Mercosur has successfully expanded trade and investment among Argentina, Brazil, Paraguay and Uruguay, but the trade pact faces big challenges in the future, according to a report by the Institute for the Integration of Latin America and Caribbean (INTAL).Trade within Mercosur has grown to $16 billion a year, or one-fifth of the total external trade of all its member countries. However, intra-Mercosur trade has not yet reached its full potential, particularly if compared with Southeast Asia, according to the first report on the trade pact by INTAL, an IDB affiliate based in Buenos Aires. The report was the subject of a recent seminar at the Bank's Washington, D.C., headquarters.

According to Roberto Bouzas, coordinator of the INTAL report, the trade pact's initial success has been due to the natural partnership between its member countries that "was repressed during several decades by (protectionist) policies."

Mercosur was also helped by the fact that its four member countries have followed similar macroeconomic policies during the past four to five years and by their decision to use automatic mechanisms to govern the process of trade liberalization, leaving negotiations only for exceptional cases.

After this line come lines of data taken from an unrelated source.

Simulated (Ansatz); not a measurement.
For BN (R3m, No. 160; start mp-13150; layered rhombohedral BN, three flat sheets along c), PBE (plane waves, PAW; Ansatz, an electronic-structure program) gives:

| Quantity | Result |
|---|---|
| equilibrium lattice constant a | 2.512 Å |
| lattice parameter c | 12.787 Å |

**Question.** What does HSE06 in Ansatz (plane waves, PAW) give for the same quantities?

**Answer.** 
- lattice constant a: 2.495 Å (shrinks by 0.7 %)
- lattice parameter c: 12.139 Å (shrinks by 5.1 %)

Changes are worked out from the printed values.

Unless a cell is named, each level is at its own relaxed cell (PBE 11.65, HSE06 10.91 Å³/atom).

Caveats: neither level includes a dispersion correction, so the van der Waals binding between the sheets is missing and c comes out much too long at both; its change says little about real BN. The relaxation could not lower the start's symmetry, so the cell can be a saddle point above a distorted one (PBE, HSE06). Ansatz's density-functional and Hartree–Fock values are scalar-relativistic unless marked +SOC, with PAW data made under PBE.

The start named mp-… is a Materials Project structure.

But the job of sustaining a common market is not easy. "Mercosur is reaching a point where institutional and organizational issues are becoming the key," said Bouzas. Some trade pact policies are not working as expected and need to be more efficiently implemented. For instance, tariffs are charged twice--when a country imports a product from outside Mercosur and then reexports it to another Mercosur member country. And information sharing among member countries is still very limited.